I know that this topic has been discussed before, but I'm still confused....

I guess the best way to frame my current question (haha...) would be a comparison of timber frame texts at the local library versus timber frame magazines at the newstand. The typical textbook contains a chapter on frame design and they almost always use photos and drawings of an example house with a perfectly symetrical frame; 4 bents, each 12ft apart with 3 bays each 8ft across, for a 36ft by 24ft frame. Then they magically fit a floor plan into that frame that has every interior wall on a main grid line.

I haven't figured out how to have functionally useful rooms with all room dimensions only multioples of 8ft or 12ft. And picking up a copy of the only commonly available magazine for ideas doesn't help. A typical issue of Timber Frame Living contains plans for several houses and everyone seems to completely ignore the buildings basic frame when laying out the floor plan. Just for fun, I've tried to determine the frame layout from the floor plans in the magazine's examples and it was pretty much impossible. (the exact opposite of the text book examples).
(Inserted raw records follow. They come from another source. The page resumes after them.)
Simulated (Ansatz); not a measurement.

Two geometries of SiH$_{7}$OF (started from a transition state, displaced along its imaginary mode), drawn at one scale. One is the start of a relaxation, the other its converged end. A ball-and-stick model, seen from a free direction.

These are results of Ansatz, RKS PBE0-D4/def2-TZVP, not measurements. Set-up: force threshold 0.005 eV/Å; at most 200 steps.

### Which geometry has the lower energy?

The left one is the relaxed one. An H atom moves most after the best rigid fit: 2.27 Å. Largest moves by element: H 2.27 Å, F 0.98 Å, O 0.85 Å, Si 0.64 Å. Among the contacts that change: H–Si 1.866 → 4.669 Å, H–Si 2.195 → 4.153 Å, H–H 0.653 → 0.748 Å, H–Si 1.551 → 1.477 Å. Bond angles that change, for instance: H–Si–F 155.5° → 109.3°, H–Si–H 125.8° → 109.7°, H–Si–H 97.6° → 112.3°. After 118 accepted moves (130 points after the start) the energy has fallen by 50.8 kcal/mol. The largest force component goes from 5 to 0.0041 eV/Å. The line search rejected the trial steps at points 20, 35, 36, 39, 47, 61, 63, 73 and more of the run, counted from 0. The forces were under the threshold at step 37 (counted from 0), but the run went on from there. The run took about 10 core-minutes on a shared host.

I realize that floor plan design should not be 'forced' by frame grid, but isn't the basic idea that the main beams and columns should 'frame' the individual rooms? (another unintended pun...) You want interior columns to come down in the corner, not the middle of a room, and you would want interior partition walls to fall under main beams; you don't want beams sitting a foot away from a parallel partition, or crashing through perpendicular partitions. The magazine homes must have either very strange frames, or incredibly minimalist frames (that would allow interior partitions almost anywhwere.)

Or have I just not learned some timber frame home design secret?